The search for appreciation and approval from the boss is a quest that's been around since the invention of the hierarchy. Everyone wants it; we all spend too much time seeking it; and oh, by the way, it can be an empty victory at best or soul-crushing at worst.
But true advocacy? A boss who is motivated, even compelled, to be your champion, to help you get the best exposure, recognition, and opportunities?
Well, that's as good as it gets.
So how do you get some of that?
For starters, it's not about being good at your job. It's not even about being great at your job. It's about being good enough to know what things to be great at.
And what are the right things to be great at? What compels a boss to fiercely advocate for an employee?

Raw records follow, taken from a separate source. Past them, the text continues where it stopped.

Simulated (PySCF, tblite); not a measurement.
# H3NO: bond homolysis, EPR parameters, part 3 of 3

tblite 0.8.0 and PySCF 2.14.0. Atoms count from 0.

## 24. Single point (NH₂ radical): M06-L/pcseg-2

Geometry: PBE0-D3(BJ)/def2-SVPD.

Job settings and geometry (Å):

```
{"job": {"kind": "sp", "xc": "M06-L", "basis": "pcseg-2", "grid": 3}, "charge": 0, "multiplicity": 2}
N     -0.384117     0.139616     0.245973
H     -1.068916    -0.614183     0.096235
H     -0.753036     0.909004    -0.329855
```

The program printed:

It turns out it's a very specific set of characteristics--traits that represent how your boss most wants your greatness to show up. I know because in doing research for my book Find the Fire, I conducted a survey of 3,000 managers to find out what behaviors make bosses most want to advocate for their employees. The key word is want--in other words, the behaviors that get bosses involved head and heart to make good things happen for that employee. I distinguish this from the usual litany of things that merely make someone promotable.
So what are these advocacy-inducing attributes?
1. You're the CEO of your projects.
Every boss appreciates someone who exhibits strong ownership of their work. But "being the CEO of your projects" warrants a special brand of admiration from the boss because it means you own your projects, every aspect of them, from vision to execution.
You leverage your boss for support and barrier-busting rather than waiting to be told what to do. This level of ownership also means you hold yourself accountable for results. And when someone demonstrated this level of accountability to me, as a boss it made me feel accountable for their career.
2. You inspire unswerving confidence that you've "got things covered."
This one is related to the above, but worthy of its own mention. Bosses often just want to know that you know. I was like this as a manager. I tried never to micromanage, but on too many occasions I had bosses that micromanaged me and wanted me to know all the details. I didn't want to know all the details. I just wanted to know that my subordinate knew the details.
If they did, it kept me from having to know everything at every level, which would have burned me out. So I really felt passionate about employees who just had it together. If I could count on them to have things covered, they could count on me to cover some serious ground in the breadth of advocacy I'd give them.
3. You consistently go above and beyond.
By far, the single thing I found most difficult to coach was initiative--the desire to not only be a self-starter but to go the extra mile when up and running.
I also found that if you had to coach someone on this, they could only ever be so good at it, which usually wasn't at a level truly worthy of "emotional advocacy." Compare this to the employee who did hit this mark--it was night and day. That employee couldn't not go above and beyond. They couldn't help but think in helpful ways outside the scope of their project, and had never uttered the words "not my square" in their life.
4. You uncover issues--and offer solutions.
No boss likes surprises. Most bosses like it when you uncover problems they didn't know they had. Every boss likes when you present solutions along with the problems you've uncovered. It's so easy to want to advocate for someone who makes your job easier. Which brings us to the next point.
5. You're a time-creator for your boss, not a time-sucker.
It's the rare soul who finds new ways to add value and take on more responsibility. That makes the boss's job easier. Anyone can be a calendar-chomper.
6. You make an effort to make your boss look good.
Lest we forget about the good old ego: It's an unspoken aspect of reciprocity. If you do things to make the boss look good, they can't help but do right by you.
So do the right things right to get the advocacy you deserve. Then pay it forward.